I wrote this column on the plane that took me from Barcelona to Las Vegas, the first stop on my world tour of smart cities – or, to be more specific, my tour of the efforts undertaken by some cities to better use information and communication technologies to improve our lives. I chose cities that are at different stages of development in this field, in different countries.
We all think we know what goes on in Las Vegas and what is afoot there every day. Casinos, good, cheap food and never-ending shows in a tacky yet sparkling environment. The city is also in the midst of complete transformation thanks to an entrepreneur who made his fortune selling shoes online. Tony Hsieh (Zappos.com) set out to transform the declining city center into a space for innovation and start-ups.
I wonder how far this initiative by one individual (not an institution) who has resources and seems to pay close attention to his surrounding community can go.
After a stop in Silicon Valley for a conference on innovative ecosystems, I will go to the South Korean city of Songdo, which was built from scratch south of Seoul on land reclaimed from the Yellow Sea.

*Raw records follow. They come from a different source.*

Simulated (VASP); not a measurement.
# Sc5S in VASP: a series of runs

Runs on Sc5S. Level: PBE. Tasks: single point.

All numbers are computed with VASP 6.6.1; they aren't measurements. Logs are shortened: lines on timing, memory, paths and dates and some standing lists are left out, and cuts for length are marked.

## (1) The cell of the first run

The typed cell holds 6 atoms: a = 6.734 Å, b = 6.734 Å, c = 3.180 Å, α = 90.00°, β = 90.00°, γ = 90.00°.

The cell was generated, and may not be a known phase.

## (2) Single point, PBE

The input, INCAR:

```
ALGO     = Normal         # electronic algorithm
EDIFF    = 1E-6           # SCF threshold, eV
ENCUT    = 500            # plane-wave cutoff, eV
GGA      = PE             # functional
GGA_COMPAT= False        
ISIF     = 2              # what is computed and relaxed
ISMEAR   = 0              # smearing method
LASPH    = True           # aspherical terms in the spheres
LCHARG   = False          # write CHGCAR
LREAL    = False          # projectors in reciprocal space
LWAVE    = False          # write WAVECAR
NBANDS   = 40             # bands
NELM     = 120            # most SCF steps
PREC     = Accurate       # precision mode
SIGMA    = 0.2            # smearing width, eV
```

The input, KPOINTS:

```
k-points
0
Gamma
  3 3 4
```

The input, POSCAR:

An American architecture firm (Gale International) is leading the project in agreement with the Korean government and in partnership with a local company, Posco. It’s a whole program. It will be interesting in this case to see how far one can go when building a city from scratch. Can you inject life into it? At what price? These are some of the questions I will try to answer.
From there I will head to Singapore, the city-state of 5.4 million inhabitants which has long understood that the massive and systematic use of ICTs was one, if not the only one, of the most obvious solutions for small fish trying to survive in a world of giants (China, India and Indonesia). I have no doubts about the implementation of this strategy, but the question is to know how far resorting to technologies, multiplying connections, attracting innovators from the regions and installing a sophisticated infrastructure can continue to push Singapore forward. One must also wonder if the long-standing political control of the country will now operate through ICTs, and to what degree.
For a complete change of scenery, the next step will be Hyderabad, India’s sixth biggest city (7.75 million inhabitants according to Wikipedia), which is much more populated than Singapore. It is a historic city that played an important role in the development of ICTs for this Asian giant. After spending too little time there during my previous world tour of innovation, I wonder to what extent technologies can truly and profoundly transform such a complex and massive environment. In a way, the question here is reversed from the one for cities built from scratch like Songdo but also Masdar, the last step of this journey.
Masdar is a completely new city being created in the Abu Dhabi desert with the promise of zero-impact energy consumption and waste emission. This other case will help measure the potential and the limits of smart cities built from scratch, which Adam Greenfield criticizes in “Against the smart city”.
This first one-month journey is just the beginning of a project I am calling “Citynnovation.” Spread over a little more than a year, it aims to answer a simple question: to what extent and under what conditions can information and communication technologies help improve the living conditions in cities…where more than half of humanity now lives?